The dusty red supergiant progenitor and the local environment of the Type II SN 2023ixf in M101

TL;DR

This study characterizes the progenitor of the nearby Type II supernova 2023ixf in M101, revealing it as a massive red supergiant with detailed properties derived from multi-wavelength data and environmental analysis.

Contribution

The paper provides the first detailed modeling of SN 2023ixf's progenitor using multi-wavelength SED fitting and environmental star formation history, clarifying its mass and circumstellar environment.

Findings

Progenitor is a 16.2–17.4 Msun red supergiant with C-rich dust.

Mass-loss rate before explosion is approximately 2×10^{-4} Msun/yr.

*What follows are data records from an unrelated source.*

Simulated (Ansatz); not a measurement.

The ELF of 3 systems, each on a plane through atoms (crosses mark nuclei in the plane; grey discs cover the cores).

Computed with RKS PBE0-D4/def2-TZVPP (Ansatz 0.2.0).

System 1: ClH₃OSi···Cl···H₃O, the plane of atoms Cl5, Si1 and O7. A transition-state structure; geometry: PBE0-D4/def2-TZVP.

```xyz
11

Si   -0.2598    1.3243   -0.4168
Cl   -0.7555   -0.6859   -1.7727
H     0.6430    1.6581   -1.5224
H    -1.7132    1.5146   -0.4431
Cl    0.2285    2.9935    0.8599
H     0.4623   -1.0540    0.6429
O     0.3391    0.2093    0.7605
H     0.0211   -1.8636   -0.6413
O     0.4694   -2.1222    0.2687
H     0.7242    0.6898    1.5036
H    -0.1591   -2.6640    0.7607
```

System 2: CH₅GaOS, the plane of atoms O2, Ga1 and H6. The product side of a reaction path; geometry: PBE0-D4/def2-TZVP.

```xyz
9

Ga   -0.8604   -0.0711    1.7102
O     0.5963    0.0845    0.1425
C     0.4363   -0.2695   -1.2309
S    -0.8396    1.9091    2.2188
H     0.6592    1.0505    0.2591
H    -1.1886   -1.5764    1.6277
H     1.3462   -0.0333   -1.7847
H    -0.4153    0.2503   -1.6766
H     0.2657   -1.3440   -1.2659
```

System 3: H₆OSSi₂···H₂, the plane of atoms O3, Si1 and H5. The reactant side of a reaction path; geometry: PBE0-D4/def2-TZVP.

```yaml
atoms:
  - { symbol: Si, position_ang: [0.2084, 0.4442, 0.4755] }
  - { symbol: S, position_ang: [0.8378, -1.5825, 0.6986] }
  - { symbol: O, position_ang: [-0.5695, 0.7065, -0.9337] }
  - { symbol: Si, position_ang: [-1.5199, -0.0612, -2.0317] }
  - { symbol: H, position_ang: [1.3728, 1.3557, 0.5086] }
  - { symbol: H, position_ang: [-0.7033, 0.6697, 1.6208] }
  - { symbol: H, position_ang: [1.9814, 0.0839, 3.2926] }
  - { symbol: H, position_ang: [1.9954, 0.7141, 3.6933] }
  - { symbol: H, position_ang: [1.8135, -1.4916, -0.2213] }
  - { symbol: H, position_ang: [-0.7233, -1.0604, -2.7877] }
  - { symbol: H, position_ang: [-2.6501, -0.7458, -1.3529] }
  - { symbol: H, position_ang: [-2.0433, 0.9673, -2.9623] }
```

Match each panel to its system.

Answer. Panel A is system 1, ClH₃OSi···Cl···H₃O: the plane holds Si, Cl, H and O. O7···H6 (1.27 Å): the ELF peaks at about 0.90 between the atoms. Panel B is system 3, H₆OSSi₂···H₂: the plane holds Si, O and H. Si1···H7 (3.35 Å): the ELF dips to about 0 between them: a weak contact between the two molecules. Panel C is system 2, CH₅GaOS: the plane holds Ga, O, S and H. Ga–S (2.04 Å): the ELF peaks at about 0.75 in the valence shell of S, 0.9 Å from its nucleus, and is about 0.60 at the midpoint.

Progenitor's initial mass estimated at 17–19 Msun from environment analysis.

Abstract

As one of the closest supernovae (SNe) in the last decade, SN 2023ixf is an unprecedented target to investigate the progenitor star that exploded. However, there is still significant uncertainty in the reported progenitor properties. In this work, we present a detailed study of the progenitor of SN 2023ixf with two independent analyses. We first modelled its spectral energy distribution (SED) based on Hubble Space Telescope optical, Spitzer mid-infrared (IR), and ground-based near-IR data. We find that stellar pulsation and circumstellar extinction have great impacts on SED fitting, and the result suggests a relatively massive red supergiant (RSG) surrounded by C-rich dust with an initial mass of 16.2--17.4 Msun. The corresponding rate of mass-loss occurring at least 3 years before the SN explosion is about $2 \times 10^{-4} M_\odot$yr$^{-1}$. We also derived the star formation history of the SN environment based on resolved stellar populations, and the most recent star-forming epoch corresponds to a progenitor initial mass of 17--19 Msun, in agreement with that from our SED fitting. Therefore, we conclude that the progenitor of SN 2023ixf is close to the high-mass end for Type II SN progenitors.